I tried to prove this theorem :
All prime ideals of a Dedekind domain is invertible. i.e, For every prime ideal $\mathfrak{p}$ of Dedekind domain $R$, there exists $\mathfrak{p}^{-1} \subseteq Frac(R)$ such that $\mathfrak{p}\mathfrak{p}^{-1} = R$ where $Frac(R)$ is a field of fractions of $R$.
An article which I'm reading says that $\mathfrak{p}\mathfrak{p}^{-1} = R$ when $\mathfrak{p}^{-1} = \{x \in Frac(R) : x\mathfrak{p} \subseteq R\}$. The first step of the article is to prove $\mathfrak{p} \subseteq \mathfrak{p}\mathfrak{p}^{-1} \subseteq R$, and the second step is to prove $\mathfrak{p}^{-1} \subsetneq R$. This two steps proves the theorem since $\mathfrak{p}$ is a maximal ideal of $R$.
My questions are
(1) Is $\mathfrak{p}\mathfrak{p}^{-1}$ an ideal of $R$? If then, how can I prove it? If not, why does $\mathfrak{p} \subseteq \mathfrak{p}\mathfrak{p}^{-1} \subseteq R$ implies $\mathfrak{p}\mathfrak{p}^{-1} = \mathfrak{p}$ or $\mathfrak{p}\mathfrak{p}^{-1} = R$?
(2) Why does $\mathfrak{p}^{-1} \subsetneq R$ implies $\mathfrak{p}\mathfrak{p}^{-1} \neq \mathfrak{p}$?
I kept thinking about this questions for several days but I don't have any idea. Can anyone help me?

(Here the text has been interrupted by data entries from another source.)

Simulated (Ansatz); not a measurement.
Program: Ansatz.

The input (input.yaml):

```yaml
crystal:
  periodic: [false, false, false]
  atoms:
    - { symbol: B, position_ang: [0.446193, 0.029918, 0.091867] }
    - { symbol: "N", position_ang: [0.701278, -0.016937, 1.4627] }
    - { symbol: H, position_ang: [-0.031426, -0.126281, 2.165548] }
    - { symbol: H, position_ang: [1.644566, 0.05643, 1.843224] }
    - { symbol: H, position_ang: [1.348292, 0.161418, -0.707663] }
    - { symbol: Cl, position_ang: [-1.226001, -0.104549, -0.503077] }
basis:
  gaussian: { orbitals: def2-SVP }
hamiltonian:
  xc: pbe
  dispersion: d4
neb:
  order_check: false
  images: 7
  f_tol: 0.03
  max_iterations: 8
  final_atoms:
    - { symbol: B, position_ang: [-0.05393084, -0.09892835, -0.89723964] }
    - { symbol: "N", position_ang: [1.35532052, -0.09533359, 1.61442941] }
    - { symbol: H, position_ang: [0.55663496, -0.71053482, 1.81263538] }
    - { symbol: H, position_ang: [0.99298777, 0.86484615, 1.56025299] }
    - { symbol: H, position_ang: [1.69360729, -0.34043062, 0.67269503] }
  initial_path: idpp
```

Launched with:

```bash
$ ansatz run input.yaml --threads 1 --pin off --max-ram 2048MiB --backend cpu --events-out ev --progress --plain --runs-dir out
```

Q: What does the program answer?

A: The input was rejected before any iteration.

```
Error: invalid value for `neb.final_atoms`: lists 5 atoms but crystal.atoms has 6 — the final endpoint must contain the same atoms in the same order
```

(Just to be clear - I am assuming that $\mathfrak{p}$ is a nonzero prime ideal, and I would guess this is what you meant as well.)
(1) Yes, it is an ideal.
It is not difficult to see that $\mathfrak{p}^{-1}$ is an $R$-submodule of $\mathrm{Frac}(R)$ and that such submodules are closed under multiplication - hence $\mathfrak{p}\mathfrak{p}^{-1}$ is is an $R$-submodule of $\mathrm{Frac}(R)$. It is also not difficult to see that the inclusion $\mathfrak{p}\mathfrak{p}^{-1} \subseteq R$ holds. Thus, it is an $R$-submodule of $R$, i.e. an ideal.
The inclusion $\mathfrak{p} \subseteq \mathfrak{p}\mathfrak{p}^{-1}$ comes from the fact that $1 \in \mathfrak{p}^{-1}$ (which is true since $1\mathfrak{p}=\mathfrak{p} \subseteq R$). Then the fact $\mathfrak{p}\mathfrak{p}^{-1}=\mathfrak{p}$ or $\mathfrak{p}\mathfrak{p}^{-1}=R$ follows from the above inclusion and the fact that $\mathfrak{p}$ is a maximal ideal of $R$ (recall that Dedekind domains have Krull dimension $1$).
Regarding (2):
Firstly, I would guess you meant $\mathfrak{p}^{-1}\not \subseteq R$ instead of $\mathfrak{p}^{-1} \subsetneq R$ in this context: The latter is certainly not true for any ideal $\mathfrak{p}$, so the implication is trivially true (or do you assume in this part of your question that $\mathfrak{p}$ is a general fractional ideal of $R$?). Moreover, since $\mathfrak{p}$ is an ideal, we have $1 \in \mathfrak{p}^{-1}$ and thus, $R \subseteq \mathfrak{p}^{-1}$. So we may assume even $R \subsetneq \mathfrak{p}^{-1}$.
So assume for contradiction that we have $\mathfrak{p}\mathfrak{p}^{-1}=\mathfrak{p}$. Notice that this implies that for any $a,b \in \mathfrak{p}^{-1},$ $ab \in \mathfrak{p}^{-1}$. Thus, $\mathfrak{p}^{-1}$ forms a ring containing $R$. Also, since $R$ is Noetherian and ${p}^{-1}$ its fractional ideal, it is finitely generated $R$-module.
Take any $a \in \mathfrak{p}^{-1} \setminus R$. Then we have $R \subseteq R[a] \subseteq \mathfrak{p}^{-1}$ and $\mathfrak{p}^{-1}$ is a ring finitely generated as an $R$-module, hence $a$ is integral over $R$ (by the characterization of an integral element). This is a contradiction, since $R$ is integrally closed.